Picture Books, Publishing, Parenting—Perhaps
Last week the New York Times published a provocative article about the state of picture-book publishing in America. It cited information from the two biggest US book retail chains, three respected independent children’s booksellers, and the major publishers Scholastic, Penguin, Simon & Schuster, and Candlewick.
Some in our children’s literature crowd nonetheless dismissed the article, suggesting not only that the headlines “Picture Books Languish as Parents Push ‘Big-Kid Books’” and “Picture Books No Longer a Staple for Children” overstated the trend, but that there was no trend to state. Others answered with paeans to picture books as valuable art and/or educational material, and still popular in libraries. Much of which, I fear, somewhat misses the point.
The Times article is primarily about a market trend. And saying that trend doesn’t, shouldn’t, or needn’t exist won’t make it stop. When Barnes & Noble reworks its shelving to carry fewer picture books, that’s significant for the future of the form. Soulless, money-hungry, trend-chasing retail corporations don’t make major changes simply because someone has a hunch. They do so because they see what’s actually selling best.
For a few years already we’ve heard from editors and agents that the market for picture books is “soft” (i.e., hard to break into). Many agents say they don’t want to see picture-book manuscripts, and firms are cutting back on those titles. This retail downturn appears to come on top of that trend. Even if sales to libraries rise (and the economy makes that dubious), an industry that’s gotten used to selling to middle- and upper-class families is in for tough changes.

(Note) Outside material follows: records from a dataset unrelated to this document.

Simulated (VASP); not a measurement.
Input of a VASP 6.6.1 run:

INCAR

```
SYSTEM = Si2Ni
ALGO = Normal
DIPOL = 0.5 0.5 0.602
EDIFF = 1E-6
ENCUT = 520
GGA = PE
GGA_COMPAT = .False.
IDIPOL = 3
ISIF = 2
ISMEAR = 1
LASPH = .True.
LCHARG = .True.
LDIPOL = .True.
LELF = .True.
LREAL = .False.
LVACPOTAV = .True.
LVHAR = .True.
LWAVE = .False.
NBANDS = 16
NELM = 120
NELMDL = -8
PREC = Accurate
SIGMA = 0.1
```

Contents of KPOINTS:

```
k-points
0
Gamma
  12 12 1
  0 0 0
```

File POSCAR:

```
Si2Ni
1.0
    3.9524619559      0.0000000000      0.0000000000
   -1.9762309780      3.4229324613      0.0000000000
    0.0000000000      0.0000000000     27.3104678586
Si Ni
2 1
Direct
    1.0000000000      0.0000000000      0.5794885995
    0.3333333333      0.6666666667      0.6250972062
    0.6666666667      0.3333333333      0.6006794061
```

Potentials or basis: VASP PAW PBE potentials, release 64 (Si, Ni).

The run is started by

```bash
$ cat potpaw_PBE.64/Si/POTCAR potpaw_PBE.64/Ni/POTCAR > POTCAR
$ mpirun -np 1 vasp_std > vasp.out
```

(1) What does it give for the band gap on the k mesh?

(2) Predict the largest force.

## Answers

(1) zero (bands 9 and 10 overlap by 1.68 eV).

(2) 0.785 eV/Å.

Some of the children’s-lit response seems to assume that our current conception of the picture book—usually 32 pages, oversized trim, full-color art, minimal text, priced under $20—is a cultural apogee. But it’s an artifact defined by a complex interplay of economics, production capabilities, and parenting and educational culture. If circumstances change some of those factors, perhaps any of those factors, and we might see something different come out the other end.
The picture-book boom of the 1980s was helped by deals with Asian printers who could deliver high-quality books more cheaply (though they also necessitated a longer lead time). At the same time, a baby boomlet produced more children, especially in the richer classes where book-buying has always been concentrated. Then came the benefits of digital production. Today those factors no longer offer new cost-savings, and picture-book prices might be bumping against a psychological barrier of $20, leaving publishers less room for profit.
Today’s demographics are less promising. Over the past fifteen years or so, a slightly oversized cohort of upper- and middle-class children have grown up, and we’ve successively seen a small picture-book boom, a middle-grade novel boom, and the current young-adult fiction boom. But what comes next? Today’s economy is poor, as the Times article acknowledges, yet those YA novels aren’t hurting. (Indeed, literary agents who have never been involved in children’s books are now proclaiming their interest in repping YA fiction.)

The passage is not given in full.